Photography has modified not only its devices for recording images but also its range of subjects and of course its means of dissemination. Traditional media such as paper and books were taken over a long time ago by their digital counterparts, which enable thousands of images to be shared on the Internet and mobile devices every day. As time went by and technology evolved, graphic formats emerged with a distinct advantage in terms of image quality, the use of animations and the layer of interaction. Many of these, such as Flash technology, were at first innovative and widely used, but rapidly replaced.
In this context, one of the formats that has existed alongside the Web since its inception, and remains popular, is GIF (Graphic Interchange Format), a form of technology developed in 1987 by the company CompuServe. Long before screen and monitor resolution brought viewers thousands or even millions of colors with sophisticated compression algorithms, such as JPGs or PNGs, the GIF already enabled graphics of a maximum of 256 colors to be inserted. A few years later, an improvement allowed more than one graph to be incorporated sequentially, and for the first time modest animations could be created on the emerging Web, with low weight and rapid display without extra plug-in. And so the ANIMATED GIF was born.
Other formats have gradually fallen into disuse because of incompatibility with new devices, their high processing requirements for proper display and visualization, or their reliance on complex tools to add animation and interactivity. Meanwhile, the GIF has continued to function, thanks to its flexibility and compatibility with many different systems, browsers and even mobile devices. As a result, it has been widely used recently, and is no longer limited to publicists and marketers.
In this context, and as part of the current trend towards immediacy, GIF has established itself as an interesting tool for visual expression and experimentation, because of its particular technical, communicative and expressive qualities. Indeed, ANIMATED GIFs enable users to create authentic moving photographs that record short, repetitive actions. Reproduction in a loop (infinite repetition) emphasizes the idea of the redundancy of the moment, and consequently the instant grows, completes the action and highlights it. Time is no longer suspended for eternity, but is now redundant. This is the case of the so-called “Cinemagraph”, a variation of the animated GIF in which movement is restricted to an area or specific element of the shot. GIFs do not attempt to freeze the instant and instead insist on it, expressing itself time and time again in the image.

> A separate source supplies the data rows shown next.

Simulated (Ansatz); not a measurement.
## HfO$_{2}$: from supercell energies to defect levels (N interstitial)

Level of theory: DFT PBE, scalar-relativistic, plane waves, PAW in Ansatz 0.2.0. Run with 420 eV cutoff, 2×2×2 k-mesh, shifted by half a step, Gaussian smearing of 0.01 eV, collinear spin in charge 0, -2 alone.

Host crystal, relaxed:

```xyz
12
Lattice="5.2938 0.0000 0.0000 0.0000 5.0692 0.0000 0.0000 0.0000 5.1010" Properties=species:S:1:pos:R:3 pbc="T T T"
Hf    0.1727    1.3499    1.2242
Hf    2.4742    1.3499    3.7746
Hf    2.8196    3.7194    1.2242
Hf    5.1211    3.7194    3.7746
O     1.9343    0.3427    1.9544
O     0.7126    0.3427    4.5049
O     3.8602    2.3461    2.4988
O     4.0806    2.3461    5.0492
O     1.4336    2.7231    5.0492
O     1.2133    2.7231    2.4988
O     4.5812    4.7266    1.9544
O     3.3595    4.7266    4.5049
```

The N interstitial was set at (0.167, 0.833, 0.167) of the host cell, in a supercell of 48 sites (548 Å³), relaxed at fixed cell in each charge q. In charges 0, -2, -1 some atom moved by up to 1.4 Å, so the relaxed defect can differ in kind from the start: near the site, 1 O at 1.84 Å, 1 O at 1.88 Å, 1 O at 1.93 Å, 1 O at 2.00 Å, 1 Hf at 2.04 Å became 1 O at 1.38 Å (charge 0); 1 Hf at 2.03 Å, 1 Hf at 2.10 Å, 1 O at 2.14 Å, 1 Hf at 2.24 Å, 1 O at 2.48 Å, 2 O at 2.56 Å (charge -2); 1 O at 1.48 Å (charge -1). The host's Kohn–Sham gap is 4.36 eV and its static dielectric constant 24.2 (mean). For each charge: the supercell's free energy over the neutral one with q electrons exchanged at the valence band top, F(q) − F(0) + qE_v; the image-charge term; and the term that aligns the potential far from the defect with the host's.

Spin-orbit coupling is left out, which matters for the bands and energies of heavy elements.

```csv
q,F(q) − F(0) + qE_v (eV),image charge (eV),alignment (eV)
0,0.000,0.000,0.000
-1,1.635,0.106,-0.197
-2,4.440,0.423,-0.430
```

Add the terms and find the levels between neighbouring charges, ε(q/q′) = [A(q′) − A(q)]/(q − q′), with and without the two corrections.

This narrows the gap between photography, cinema and video. These frames in movement allude to the first cinematographic films by the Lumière brothers, which captured instants of an action and reproduced the sequence to emulate movement. Unlike that era, viewers are currently not only accustomed to images but oversaturated with them. Observation is no longer guided by surprise, but by identification with an instant that is indefinitely prolonged.
In contrast with the visual quality of cinema and photography, ANIMATED GIFs remind us of the texture of the first video cameras, a pastel-colored, poor quality image lacking depth. Cinema and photography maintain a certain expressive and visual independence from video and GIF. Those media refer to different concepts, as they have varied methods of dissemination and a different form of interaction with the viewer. They establish a relationship with an active spectator who repeatedly gives meaning to the image, reconstructing and reinterpreting in accordance with various factors that range from perception and the relation of each person to time, to external factors such as interface and the device supporting the image.
And yet, the contents manipulated by GIFs often draw on images extracted specifically from photographs, films or videos, and treated to emphasize a concrete action or some elements in movement. GIF narratives are ephemeral but reiterative, describing the instant and action, delving into content and the capacity for seduction and transmitting ideas and feelings. Indeed, action in movement is always the backbone of a visual construction charged with meanings.
Not surprisingly, this digital format is currently being explored by visual artists and photographers, to produce images in movement as an alternative to the formulas of cinema, video or animation shots. Though it may seem complex to understand the spectrum in which the ANIMATED GIF exists, the format has transformed its limited scope in the use of time into its greatest asset, with extensive expressive and conceptual possibilities. It also provides guidelines to redefine the notions and concepts, even at a theoretical level, involved in the constant evolution of photography, which will certainly not be the same in years to come.